In such circumstances the International itself was bound to degenerate. The congresses, which were at one time the scene of passionate discussion on tactical questions, degenerated into bureaucratically organized theatrical performances staged by reformistic politicians and bureaucrats. There was but one force that could make of this international union of Social Democratic Parties a living, necessary thing. That was the international policy of imperialism with its ever growing menace of world-war.

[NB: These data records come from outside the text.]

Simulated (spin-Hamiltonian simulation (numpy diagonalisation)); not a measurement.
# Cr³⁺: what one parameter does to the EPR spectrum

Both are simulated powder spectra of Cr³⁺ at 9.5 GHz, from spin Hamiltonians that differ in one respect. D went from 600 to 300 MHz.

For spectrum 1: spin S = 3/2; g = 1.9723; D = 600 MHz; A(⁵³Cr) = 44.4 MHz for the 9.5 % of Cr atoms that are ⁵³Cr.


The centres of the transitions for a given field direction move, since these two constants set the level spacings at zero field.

In opposition to the Old International, whose center of gravity lay in the international policy of the proletariat, the New International lacked a clearly defined international policy. It was concerned with questions of internal politics, questions and struggles that were caused by the development of capitalism in each individual country. This had to change when imperialism, with its militaristic armaments, its endless conflicts among the various States, its ever-present menace of war, raised its head. The new international policy must needs be entirely different from that of Marx and Engels. At that time the defense of European democracy against Czarism was the aim of the International. To-day, after the Russian Revolution, it could only be to defend the proletariat against world-war, to preserve world-peace. The International should, therefore, have become a firm union of the working class parties of all countries against war. The party has always striven toward this end, has always emphasized this phase of its activity. The highest expression of this effort was reached in the International Congress at Basel, where Social Democratic representatives from all countries protested against war and declared that they would do everything in their power to prevent it. But behind this declaration there lay much more fear of war than firm determination to take up the fight against it. Its outward form, the session in the church, the ringing of bells, the avoidance of all discussion as to how and with what means war was to be prevented — all these things betrayed the effort to mesmerize the governments with words and outward appearances, instead of trying to organize the real strength of the proletariat and preparing it for a struggle so difficult and requiring so many sacrifices. And when finally the governments really wanted war, there was neither the strength nor the courage to take up the fight. Internationalism went up in smoke and the International lay in ruins.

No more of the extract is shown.